ECW December to Dismember, Augusta, GA

A request. It’s the EXTREME Elimination Chamber for Big Show’s fake ECW title. These Extremists will be extreming all over the ECW hotbed of Augusta, Georgia!

This Chamber is different from normal: It has weapons. Extreme weapons!

(Requests open and tips always appreciated!)

Big Show’s held the ECW title since July, when that dastardly Paul Heyman helped him defeat Rob Van Dam, ending Van Dam’s three-week reign that kicked off the rebooted ECW as a WWE “brand.”

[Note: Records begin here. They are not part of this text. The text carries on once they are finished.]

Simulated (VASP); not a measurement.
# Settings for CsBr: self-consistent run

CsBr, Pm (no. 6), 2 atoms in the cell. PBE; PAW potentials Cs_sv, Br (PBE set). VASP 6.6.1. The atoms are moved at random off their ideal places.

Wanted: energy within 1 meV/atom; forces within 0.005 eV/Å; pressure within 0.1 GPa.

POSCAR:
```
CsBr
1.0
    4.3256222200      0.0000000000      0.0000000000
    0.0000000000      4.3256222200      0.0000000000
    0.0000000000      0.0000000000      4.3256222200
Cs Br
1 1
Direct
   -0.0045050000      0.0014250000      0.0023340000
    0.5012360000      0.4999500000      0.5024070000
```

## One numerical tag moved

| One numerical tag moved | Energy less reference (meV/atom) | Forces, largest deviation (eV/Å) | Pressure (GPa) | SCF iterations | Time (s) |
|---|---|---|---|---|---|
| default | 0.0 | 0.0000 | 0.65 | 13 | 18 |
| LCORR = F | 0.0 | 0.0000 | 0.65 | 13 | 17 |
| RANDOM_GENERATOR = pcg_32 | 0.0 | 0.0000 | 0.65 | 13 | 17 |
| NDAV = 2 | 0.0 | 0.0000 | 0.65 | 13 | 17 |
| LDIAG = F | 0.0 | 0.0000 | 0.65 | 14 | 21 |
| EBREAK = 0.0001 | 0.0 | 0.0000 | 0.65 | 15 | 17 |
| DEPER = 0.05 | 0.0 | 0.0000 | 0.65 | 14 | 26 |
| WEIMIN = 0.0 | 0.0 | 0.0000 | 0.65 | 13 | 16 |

The match was originally supposed to have Sabu, but they replaced him with Hardcore Holly after Sabu was injured backstage. Story-wise, it’s an obvious Heyman ploy, to give Big Show backup in both Test and Holly. Holly had been originally set for the match but Lashley stole his spot, and now he’s back in. The real story was just that Sabu predictably was not fitting well in WWE, even on the little “hardcore” “third brand,” because they felt he was pretty worthless outside of weapons and highspots, which was pretty much true by 2006 but also could still be rad if allowed to just be what he was. But WWE didn’t really want a guy they thought couldn’t do fuck else. He wound up released in May 2007.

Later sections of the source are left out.